Spices are, of course, what Sri Lanka is well known for. The sweet and aromatic Ceylon cinnamon was traded by early Arab merchants, and from the early 1500s cinnamon became the prime draw for European powers, with the Portuguese and later the Dutch all clamouring for a share of the spice trade. Other spices, including pepper, cardamom, cloves, nutmeg, and mace, were also important and remain major exports today. Sri Lanka is, in fact, the ninth largest exporter of spices in the world, and the industry now accounts for about 56 percent of the country’s total agricultural exports.
At the very top of my Sri Lanka list was a visit to a Spice Garden. I had researched so much into the subject I was making myself dizzy. There are an astonishing number of them around, from large commercial ones to small family-run farms, though warnings exist that some can feel like tourist traps.
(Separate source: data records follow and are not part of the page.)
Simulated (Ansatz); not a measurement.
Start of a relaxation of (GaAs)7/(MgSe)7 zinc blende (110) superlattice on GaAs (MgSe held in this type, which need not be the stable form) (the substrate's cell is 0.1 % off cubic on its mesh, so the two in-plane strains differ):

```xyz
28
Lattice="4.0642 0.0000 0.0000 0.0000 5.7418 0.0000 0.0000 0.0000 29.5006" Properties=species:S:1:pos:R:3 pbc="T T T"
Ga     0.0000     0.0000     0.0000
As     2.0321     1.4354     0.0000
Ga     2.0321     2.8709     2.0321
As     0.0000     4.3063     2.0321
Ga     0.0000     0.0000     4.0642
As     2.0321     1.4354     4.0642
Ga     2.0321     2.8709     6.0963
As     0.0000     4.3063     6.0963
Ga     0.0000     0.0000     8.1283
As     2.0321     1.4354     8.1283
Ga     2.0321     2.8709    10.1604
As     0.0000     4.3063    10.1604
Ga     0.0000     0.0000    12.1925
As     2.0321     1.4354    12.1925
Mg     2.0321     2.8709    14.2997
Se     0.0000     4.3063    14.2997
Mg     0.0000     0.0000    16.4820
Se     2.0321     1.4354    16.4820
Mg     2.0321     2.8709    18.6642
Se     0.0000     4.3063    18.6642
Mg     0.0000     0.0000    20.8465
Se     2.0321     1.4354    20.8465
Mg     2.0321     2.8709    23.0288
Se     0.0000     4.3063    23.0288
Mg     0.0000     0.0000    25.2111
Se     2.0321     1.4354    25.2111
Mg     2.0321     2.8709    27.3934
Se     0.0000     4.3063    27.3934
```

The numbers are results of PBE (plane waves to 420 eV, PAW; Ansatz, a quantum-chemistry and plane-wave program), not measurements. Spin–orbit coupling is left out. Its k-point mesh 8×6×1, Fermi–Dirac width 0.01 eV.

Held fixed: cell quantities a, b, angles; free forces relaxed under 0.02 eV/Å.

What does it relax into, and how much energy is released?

Our trip unfolded slightly differently than planned, with our driver gently steering us toward places on our route that he thought we would enjoy, rather than the ones I had obsessively bookmarked. We ended up at a more commercial spice garden on the main road, not quite what I had pictured, but interesting in its own way. I am reluctant to call it a tourist trap, as we could have said no.
Although the roadside billboard described it as the oldest Spice Garden in Sri Lanka, I could find no evidence to back that up. There was still plenty to learn, and the gentleman showing us around was very knowledgeable, even if he looked a bit crestfallen when he realised we were not signing up for the full Ayurveda massage experience. The familiar “no pressure to buy” routine followed, and Sri Lankans are so genuinely warm that, despite my best intentions, I still walked away with a bag heaving with overpriced spices, peppers, and oils!
Next on my list were some cooking classes. In Ella, we chose a vegetarian class at Ella Spice Garden. It is a busy place tucked down a narrow road off the main street in Ella. I am so glad we went. We loved the class, the airy, bright space it was laid out in, and most of all Theeka, who has a wild passion for teaching people about Sri Lankan food and growing things. He has his own small spice garden, lovingly tended at the bottom of the property, where you do a short walk around before the class. We smelt cloves straight off their buds, saw cardamom on the plant, beautiful pandan leaves, curry leaf trees, and so much more.






The class ran like a well-oiled machine, with everyone gently nudged into chopping, rolling, or stirring something. We learnt how to make coconut roti, a comforting dhal, a quick okra stir fry, and a few other homely dishes that felt wonderfully doable. Along the way we were taken through the fragrant world of Sri Lankan spices, the different curry powders that give each dish its personality, and the generous use of fresh coconut and coconut oil in just about everything. The 100 clove garlic curry was definitely a highlight. We bought some of his aromatic curry powders at the small on site shop, and I may have purchased an 80 cm stick of the most fragrant cinnamon I have ever smelt, the issue of transporting this and our growing excess baggage being a future problem.









Our other cooking demonstration on this trip was a little different. In Sigiriya, my overwhelm and inability to say no steered us toward a different experience than one I would have chosen myself. The journey getting there was apparently a must do in Sigiriya and clearly a solid part of the tourist itinerary. After a short, bumpy trip in a traditional bullock cart, we crossed a small dam in a Sri Lankan fishing boat (oruwa) where the boatmen showed us how to fashion hats from lily pad leaves and then promptly decorated my daughter with bits of lily flower jewellery, a skill so inventive that I suspect we may never have occasion to use it again.









On our arrival, the preparations for lunch were already underway. I think the term “farm to table” aptly applies here. The vegetables were grown on site, right down to the rice, which was shucked in front of us. We prepared the coconut milk from scratch and then strong armed our way through rolling the sambol on a traditional miris gala, a flat stone slab with a pestle. Cooking was done over outdoor kitchen fires, with clay pots as the vessels, giving everything a smoky, earthy aroma.









Lunch was a feast of nine dishes, each one showcasing fresh ingredients and bold spices. The unique mango curry, gourd and pumpkin curries, cucumber salad, a mix of sambols, and fried local fish made for an excellent lunch.









A final wander through the vegetable garden followed, along with a demonstration of how to make palm-leaf fronds for roofing. I did wonder briefly whether this setup was slightly exploitative on the part of the tour operator, hoping that the talented lady we met truly benefited from our visit. In future, I would definitely seek out more ethical tours that directly support the villagers.



So, whilst I never did get to visit my dream spice garden or learn how to roll cinnamon, we saw some fascinating techniques and learnt firsthand the use of an amazing variety of local ingredients and spices that make up the amazing Sri Lankan dishes. I will keep these memories, smells, and tastes in my favourite travel folder for years to come!